Python API reference

All described objects can be imported from the zappend.api module.

Function `zappend()`

`zappend.api.zappend(slices, config=None, **kwargs)`

Robustly create or update a Zarr dataset from dataset slices.

The zappend function concatenates the dataset slices from given slices along a given append dimension, e.g., "time" (the default) for geospatial satellite observations. Each append step is atomic, that is, the append operation is a transaction that can be rolled back, in case the append operation fails. This ensures integrity of the target data cube target_dir given in config or kwargs.

Each slice item in slices provides a slice dataset to be appended. The interpretation of a given slice item depends on whether a slice source is configured or not (setting slice_source).

If no slice source is configured, a slice item must be an object of type str, FileObj, xarray.Dataset, or SliceSource. If str or FileObj are used, they are interpreted as local dataset path or dataset URI. If a URI is used, protocol-specific parameters apply, given by the configuration parameter slice_storage_options.

If a slice source is configured, a slice item represents the argument(s) passed to that slice source. Multiple positional arguments can be passed as list, multiple keyword arguments as dict, and both as a tuple of list and dict.

Parameters:

Name	Type	Description	Default
`slices`	`Iterable[Any]`	An iterable that yields slice items.	required
`config`	`ConfigLike`	Processor configuration. Can be a file path or URI, a `dict`, `None`, or a sequence of the aforementioned. If a sequence is used, subsequent configurations are incremental to the previous ones.	`None`
`kwargs`	`Any`	Additional configuration parameters. Can be used to pass or override configuration values in config.	`{}`

Returns:

Type	Description
`int`	The number of slices processed. The value can be useful if the number of items in `slices` is unknown.

Class `SliceSource`

Bases: ABC

Slice source interface definition.

A slice source is a closable source for a slice dataset.

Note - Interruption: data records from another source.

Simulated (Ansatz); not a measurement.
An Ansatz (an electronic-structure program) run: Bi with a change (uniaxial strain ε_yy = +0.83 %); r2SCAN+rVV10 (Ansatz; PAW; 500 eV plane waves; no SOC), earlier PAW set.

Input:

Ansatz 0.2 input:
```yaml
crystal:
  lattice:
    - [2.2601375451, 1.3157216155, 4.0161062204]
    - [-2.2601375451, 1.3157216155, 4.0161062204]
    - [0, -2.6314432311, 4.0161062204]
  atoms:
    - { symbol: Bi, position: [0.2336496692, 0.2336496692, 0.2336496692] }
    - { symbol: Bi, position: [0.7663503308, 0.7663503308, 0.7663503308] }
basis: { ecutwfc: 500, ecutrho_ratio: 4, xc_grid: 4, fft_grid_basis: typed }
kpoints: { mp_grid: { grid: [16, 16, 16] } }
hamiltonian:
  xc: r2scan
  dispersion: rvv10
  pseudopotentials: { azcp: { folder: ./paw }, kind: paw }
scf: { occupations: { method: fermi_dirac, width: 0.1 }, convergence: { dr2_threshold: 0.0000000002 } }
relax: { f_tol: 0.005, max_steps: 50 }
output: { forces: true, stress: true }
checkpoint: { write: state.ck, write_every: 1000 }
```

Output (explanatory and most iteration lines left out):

A slice source is intended to be implemented by users. An implementation must provide the methods get_dataset() and close().

If your slice source class requires the processing context, your class constructor may define a ctx: Context as 1st positional argument or as keyword argument.

`close()`

Close this slice source. This should include cleaning up of any temporary resources.

This method is not intended to be called directly and is called exactly once for each instance of this class.

`dispose()`

Deprecated since version 0.6.0, override close() instead.

`get_dataset()` `abstractmethod`

Open this slice source, do some processing and return a dataset of type xarray.Dataset as result.

This method is not intended to be called directly and is called exactly once for each instance of this class.

It should return a dataset that is compatible with target dataset:

slice must have same fixed dimensions;
append dimension must exist in slice.

Returns:

Type	Description
`Dataset`	A slice dataset.

Class `Context`

Provides access to configuration values and values derived from it.

Parameters:

Name	Type	Description	Default
`config`	`Dict[str, Any] \| Config`	A validated configuration dictionary or a `Config` instance.	required

Raises:

Type	Description
`ValueError`	If `target_dir` is missing in the configuration.

`config: Config` `property`

The processor configuration.

`last_append_label: Any | None` `property`

The last label found in the coordinate variable that corresponds to the append dimension. Its value is None if no such variable exists or the variable is empty or if config.append_step is None.

`target_metadata: DatasetMetadata | None` `property` `writable`

The metadata for the target dataset. May be None while the target dataset hasn't been created yet. Will be set, once the target dataset has been created from the first slice dataset.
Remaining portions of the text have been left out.